The whole quota business is going to get nonsensical from now on. After the Andhra Pradesh High Court last week threw out the 4.5 percent special minority quota (supposedly meant for Muslims) within the broader OBC (other backward classes) reservation, the Centre has vowed to challenge it in the Supreme Court.
What we are staring at is two ridiculous possibilities: a further atomisation of quotas where both SC/ST and OBC quotas are further chopped up into sub-quotas for various sub-castes and religious minorities to benefit from. Or we could see the specific exclusion of castes from the quotas to ensure that the weakest sections of various castes benefit.
While we will have to wait and see what happens in the highest court, it is worth pointing out that this is the fourth time the Andhra High Court has struck down a minority quota for government jobs. It can’t be wrong four times in a row. It is thus worth examining the real underlying issue in this case.
From all accounts, almost no one is opposing the inclusion of Muslims in the OBC quota. Many states already have such inclusions, and the courts have not found them problematic. Reason: Muslims are there because of the castes they belong to, not their religion. The problem, therefore, relates to creating a Muslim sub-quota within the OBC quota.
This is why the Andhra High Court shot down two office memoranda (OMs) issued by the government of India in December 2011 which brought in this sub-quota. In a public interest litigation (PIL) filed by R Krishnaiah, the Andhra High Court held thus: “On the plain language of the OMs, it seems to us quite clear that the sub-quota has been created only on grounds of religion and nothing else. This is clearly impermissible in view of the specific language of Article 15(1) of the Constitution as well as Article 16(2) of the Constitution”.
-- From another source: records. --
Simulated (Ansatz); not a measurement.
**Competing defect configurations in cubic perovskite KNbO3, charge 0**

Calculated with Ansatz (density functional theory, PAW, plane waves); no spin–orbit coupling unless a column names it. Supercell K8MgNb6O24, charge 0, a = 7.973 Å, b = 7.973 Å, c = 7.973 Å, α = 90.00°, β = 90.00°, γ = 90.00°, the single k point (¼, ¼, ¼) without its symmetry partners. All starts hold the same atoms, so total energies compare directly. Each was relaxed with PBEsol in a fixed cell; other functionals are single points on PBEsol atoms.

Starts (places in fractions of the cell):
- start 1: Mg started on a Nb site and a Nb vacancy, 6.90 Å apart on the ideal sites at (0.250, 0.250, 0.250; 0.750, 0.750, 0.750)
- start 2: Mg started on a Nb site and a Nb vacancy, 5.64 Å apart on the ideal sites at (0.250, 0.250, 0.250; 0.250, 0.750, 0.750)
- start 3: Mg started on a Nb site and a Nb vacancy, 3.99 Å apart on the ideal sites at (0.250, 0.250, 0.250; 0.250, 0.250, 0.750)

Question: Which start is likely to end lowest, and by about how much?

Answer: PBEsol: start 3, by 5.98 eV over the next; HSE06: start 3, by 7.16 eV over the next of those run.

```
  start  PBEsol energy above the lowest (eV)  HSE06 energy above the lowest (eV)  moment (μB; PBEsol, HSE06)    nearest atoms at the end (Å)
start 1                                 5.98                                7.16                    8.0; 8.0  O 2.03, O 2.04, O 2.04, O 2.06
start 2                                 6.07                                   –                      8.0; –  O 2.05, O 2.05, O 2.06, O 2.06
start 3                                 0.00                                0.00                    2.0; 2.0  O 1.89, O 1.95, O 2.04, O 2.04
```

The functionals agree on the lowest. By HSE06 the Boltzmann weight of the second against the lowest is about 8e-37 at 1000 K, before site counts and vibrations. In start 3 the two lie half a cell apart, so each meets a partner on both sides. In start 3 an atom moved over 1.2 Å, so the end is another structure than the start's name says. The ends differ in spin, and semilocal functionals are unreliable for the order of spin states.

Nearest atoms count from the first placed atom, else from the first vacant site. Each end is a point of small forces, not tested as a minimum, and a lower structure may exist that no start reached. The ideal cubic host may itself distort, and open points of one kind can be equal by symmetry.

However, on pure logic, it is difficult to oppose quotas on the basis of religion when caste is fine. The important issue to examine is this: why do Muslims need religion-based quotas when they are already part of the OBC quota?
One reason is, of course, political. Since Muslims are a large vote-bank, it makes sense for politicians to promise them sub-quotas. However, even without all this political manoeuvring, it seems that Muslims are not able to get their fair share of jobs despite the quotas. This is the reason why one needs a sub-quota.
The underlying logic of the sub-quota is the same as that for quotas. We need quotas for the poor or underprivileged because they can’t compete with the privileged. The sub-quota has the same justification: we need them because some sections of OBCs (eg, Muslims) cannot compete with other varieties of OBCs.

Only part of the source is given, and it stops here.